Chapter 4. Indexing Data

In this chapter, we're going to explore ways to get data into Solr. The process of doing this is referred to as indexing, although the term importing is also used.

This chapter is structured as follows:

  • Communicating with Solr
  • Sending data using Solr's Update-XML, JSON, and CSV formats
  • Commit, optimize, and rollback the transaction log
  • Atomic updates and optimistic concurrency
  • Importing content from a database or XML using Solr's DataImportHandler (DIH)
  • Extracting text from rich documents through Solr's ExtractingRequestHandler (also known as Solr Cell)
  • Post-processing documents with UpdateRequestProcessors

You will also find some related options in Chapter 9, Integrating Solr, that have to do with language bindings and framework integration, including a web crawler. Most use Solr's Update-XML format.

Tip

In a hurry?

There are many approaches to indexing, and you don't need to be well versed in all of them. The section on commit and optimize is important for everyone because it is universal. If you plan to use a Solr integration framework that handles indexing data, such as Sunspot for Ruby on Rails, then you can follow the documentation for that framework and skip this chapter for now. Otherwise, the DataImportHandler will likely satisfy your needs.

Communicating with Solr

There are quite a few options when it comes to importing data into Solr. In this section, we'll examine a few of those, and then follow up with interaction examples. Details on specific formats, such as Solr's Update-XML, will come later.

The following diagram represents the high-level workflow of the indexing process in Solr. In addition to the predefined importing mechanisms, you can also build custom import handlers. Before generating the index, Solr uses the field definitions and other configurations from schema.xml and solrconfig.xml to process the data for each field.

Communicating with Solr

Using direct HTTP or a convenient client API

Most applications interact with Solr over HTTP. This can either be done using a typical HTTP client, or indirectly via a Solr integration API such as SolrJ or Sunspot. Such APIs are discussed in Chapter 9, Integrating Solr.

Note

Another option is to embed Solr into your Java application instead of running it as a server. The SolrJ API is conveniently used for both remote and embedded use. More information about SolrJ and Embedded Solr can be found in Chapter 9, Integrating Solr.

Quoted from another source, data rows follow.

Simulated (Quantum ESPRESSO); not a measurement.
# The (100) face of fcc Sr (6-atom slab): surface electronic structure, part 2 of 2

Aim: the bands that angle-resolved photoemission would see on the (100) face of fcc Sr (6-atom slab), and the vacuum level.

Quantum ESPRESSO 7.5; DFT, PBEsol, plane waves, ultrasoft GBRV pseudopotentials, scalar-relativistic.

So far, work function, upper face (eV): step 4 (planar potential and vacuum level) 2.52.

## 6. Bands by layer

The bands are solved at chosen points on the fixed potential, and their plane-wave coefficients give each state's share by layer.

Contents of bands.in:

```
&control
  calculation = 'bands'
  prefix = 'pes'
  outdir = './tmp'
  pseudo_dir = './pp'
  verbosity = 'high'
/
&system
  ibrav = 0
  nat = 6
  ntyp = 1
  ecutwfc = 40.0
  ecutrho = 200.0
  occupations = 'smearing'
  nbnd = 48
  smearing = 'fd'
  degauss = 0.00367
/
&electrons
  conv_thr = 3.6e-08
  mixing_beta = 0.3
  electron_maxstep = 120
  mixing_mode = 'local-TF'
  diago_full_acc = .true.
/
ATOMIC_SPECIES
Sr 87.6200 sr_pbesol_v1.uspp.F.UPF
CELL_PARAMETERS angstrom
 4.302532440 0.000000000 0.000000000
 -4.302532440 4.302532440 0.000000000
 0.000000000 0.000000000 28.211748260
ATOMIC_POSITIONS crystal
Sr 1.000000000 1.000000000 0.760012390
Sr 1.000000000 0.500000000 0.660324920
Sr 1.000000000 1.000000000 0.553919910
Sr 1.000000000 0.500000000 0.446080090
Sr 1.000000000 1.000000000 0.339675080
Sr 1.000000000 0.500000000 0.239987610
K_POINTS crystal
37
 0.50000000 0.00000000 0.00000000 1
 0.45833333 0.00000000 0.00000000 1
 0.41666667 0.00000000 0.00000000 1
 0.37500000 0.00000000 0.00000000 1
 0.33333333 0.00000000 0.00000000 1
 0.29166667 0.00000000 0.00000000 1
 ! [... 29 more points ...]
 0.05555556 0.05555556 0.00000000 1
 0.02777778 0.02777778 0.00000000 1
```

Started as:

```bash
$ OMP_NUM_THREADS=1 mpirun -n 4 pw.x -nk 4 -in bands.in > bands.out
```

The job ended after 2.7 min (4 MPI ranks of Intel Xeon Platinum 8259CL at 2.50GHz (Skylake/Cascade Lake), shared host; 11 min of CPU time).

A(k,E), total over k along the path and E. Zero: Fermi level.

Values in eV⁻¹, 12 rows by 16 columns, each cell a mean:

Pushing data to Solr or have Solr pull it

Even though an application will be communicating with Solr over HTTP, it does not have to include the documents to be indexed in the request. Solr supports what it calls remote streaming in which it's given a URL to the data. It might be an HTTP URL, but it's more likely to be a filesystem-based URL, applicable when the data is already on Solr's machine or a locally accessible filesystem. This option avoids the overhead of sending documents over HTTP. Another way to ask Solr to pull data is to use the DataImportHandler (DIH), which can pull data from a database and other sources. The DIH offers an extensible framework that can be adapted to custom data sources.

Data formats

The following are various data formats for indexing data into Solr:

  • Solr's Update-XML: Solr accepts documents that are expressed in XML conforming to a simple Solr-specific format. This XML option also has support for commands such as delete, commit, and optimize.

    Other XML: Any arbitrary XML can be given to Solr along with an XSLT file that Solr will use to translate the XML to the Update-XML format for further processing. There is a short example of this in the Importing XML from a file with XSLT section, by way of comparison.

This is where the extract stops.